Dear wives:
When your husband regails you with the troubles he's had at the office, or maybe his dreams about the future, this is NOT the time to reason with him. This is NOT the time to tell him, "Everybody has troubles, so just suck it up," or "Wow, that's a pretty far-fetched dream You're not expecting ME to go along with that, are you?"
Nope, that's the surest way to marital discord. So, to help you wives out, I hereby present to you five manly-approved responses that, even though you think he's a total idiot and needs to just go mow the yard, will make him think that you actually care.
1. "I wish you had a better group of people to work with. You could quit and go work at Burger King, which means we'd probably lose the house, but whatever you decide, I'll support your decision."

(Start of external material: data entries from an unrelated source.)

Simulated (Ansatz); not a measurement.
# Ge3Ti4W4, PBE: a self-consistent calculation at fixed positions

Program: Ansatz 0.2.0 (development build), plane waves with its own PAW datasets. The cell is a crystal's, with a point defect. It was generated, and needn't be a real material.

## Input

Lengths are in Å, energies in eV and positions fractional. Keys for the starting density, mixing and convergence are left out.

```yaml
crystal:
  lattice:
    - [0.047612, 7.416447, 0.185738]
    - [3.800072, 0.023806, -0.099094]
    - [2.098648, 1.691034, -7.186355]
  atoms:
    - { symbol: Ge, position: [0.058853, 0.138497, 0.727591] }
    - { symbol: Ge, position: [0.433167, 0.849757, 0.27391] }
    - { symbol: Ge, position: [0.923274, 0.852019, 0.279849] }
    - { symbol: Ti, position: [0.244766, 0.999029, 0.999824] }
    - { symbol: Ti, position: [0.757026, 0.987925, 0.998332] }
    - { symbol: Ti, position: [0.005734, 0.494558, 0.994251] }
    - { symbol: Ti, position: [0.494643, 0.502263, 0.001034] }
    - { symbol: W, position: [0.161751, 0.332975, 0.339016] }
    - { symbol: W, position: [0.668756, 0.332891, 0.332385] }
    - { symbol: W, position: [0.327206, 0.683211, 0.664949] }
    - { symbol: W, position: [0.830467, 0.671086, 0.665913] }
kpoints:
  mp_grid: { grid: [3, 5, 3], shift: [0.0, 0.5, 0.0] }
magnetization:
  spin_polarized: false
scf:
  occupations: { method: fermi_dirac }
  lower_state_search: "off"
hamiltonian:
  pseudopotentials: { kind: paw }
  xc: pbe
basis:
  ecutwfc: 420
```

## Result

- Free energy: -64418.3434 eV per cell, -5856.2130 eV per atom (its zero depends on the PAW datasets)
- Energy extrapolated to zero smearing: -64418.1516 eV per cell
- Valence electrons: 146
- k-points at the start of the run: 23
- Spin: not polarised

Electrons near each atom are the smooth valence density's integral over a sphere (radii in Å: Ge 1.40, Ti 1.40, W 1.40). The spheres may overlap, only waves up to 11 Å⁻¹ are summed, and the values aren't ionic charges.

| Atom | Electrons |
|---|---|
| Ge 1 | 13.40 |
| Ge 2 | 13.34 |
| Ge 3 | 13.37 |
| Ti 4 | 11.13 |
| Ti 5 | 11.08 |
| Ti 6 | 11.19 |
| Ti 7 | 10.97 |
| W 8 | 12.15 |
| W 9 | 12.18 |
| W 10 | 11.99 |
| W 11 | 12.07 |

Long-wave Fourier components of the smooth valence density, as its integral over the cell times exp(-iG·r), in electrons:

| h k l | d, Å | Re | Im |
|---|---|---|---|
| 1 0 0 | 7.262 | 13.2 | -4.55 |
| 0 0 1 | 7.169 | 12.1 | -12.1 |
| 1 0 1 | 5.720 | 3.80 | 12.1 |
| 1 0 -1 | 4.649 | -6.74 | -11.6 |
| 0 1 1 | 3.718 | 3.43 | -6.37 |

2. "Sailing around the world would be a wonderful adventure, if it wasn't for the fact that I get seasick all the time and would probably barf on your poop deck. But if that's what you want me to do, then we'll make it happen."
3. "No, I don't think it's right that you have to suck up to your boss. You're a manly man, needing power and people to do what YOU say. You're a Stud! But until then, could you open up this jar of pickles?"
4. No, I don't think it's at all crazy that you want us to spend Christmas in Canada, staying several nights in that motel made entirely of ice. But honey, I get so cold. You don't want me cold, do you? Cold and frigid? I'll leave the decision up to you.
5. Of course you can have goats. I think goats are adorable. But you'll have to take care of them, feed them, and love them all by yourself, because I wouldn't want to be held responsible if something went wrong, like maybe they accidentally got barbecued on the grill.